Restoration of Rights

Three Things You Need to Know About Rights Restoration in Virginia

Being convicted of a felony often carries an unfair stigma. Long after you’ve paid your dues, that conviction can prevent you from exercising your constitutional rights to vote, serve on a jury or run for office. That’s why I gladly help eligible people get their civil rights restored.

Here are the three things you need to know about rights restoration in Virginia.

1. You Have to Meet Certain Criteria to Get Your Rights Restored

Not everyone is eligible for rights restoration. The main thing is that you must be completely finished serving the sentence for your crime, including any term of supervised release (such as probation or parole).

2. Civil Rights Restoration Does Not Include the Right to Carry a Firearm

While the right to bear arms is protected by the Constitution, it’s not included in Virginia civil rights restoration. If you have a felony conviction and you want to legally carry a gun, you’ll need to petition the court to have your gun rights restored. I can help you with that process.

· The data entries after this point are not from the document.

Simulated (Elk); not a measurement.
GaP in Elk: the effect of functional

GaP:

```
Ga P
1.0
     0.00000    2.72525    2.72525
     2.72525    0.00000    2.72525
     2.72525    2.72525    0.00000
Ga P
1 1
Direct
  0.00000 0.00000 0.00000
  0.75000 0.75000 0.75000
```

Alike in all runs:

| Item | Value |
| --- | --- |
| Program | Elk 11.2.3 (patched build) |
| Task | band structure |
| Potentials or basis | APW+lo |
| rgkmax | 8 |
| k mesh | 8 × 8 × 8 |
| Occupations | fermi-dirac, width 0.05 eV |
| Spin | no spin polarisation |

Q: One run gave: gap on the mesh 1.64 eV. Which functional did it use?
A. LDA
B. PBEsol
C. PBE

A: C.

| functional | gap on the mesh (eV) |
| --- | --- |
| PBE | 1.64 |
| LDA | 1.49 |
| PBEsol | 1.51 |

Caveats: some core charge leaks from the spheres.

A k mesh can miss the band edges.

3. In Virginia, Restoration of Your Civil Rights Is Not Guaranteed

Civil rights for felons are restored by the Governor of Virginia. As an attorney, I can help you request that your rights be restored, but I can’t ensure that the request will be granted. If your rights were restored by Governor Terry McAuliffe’s executive order in 2016, that restoration may have been overturned by the Supreme Court of Virginia.

Click here to look up your name and Social Security number to see the current status of your civil rights.

Margaret B. Davis is a criminal defense attorney in Richmond, Virginia, who helps clients petition for civil rights restoration — at no cost. Call or text (804) 250-4380 anytime for a confidential, free consultation.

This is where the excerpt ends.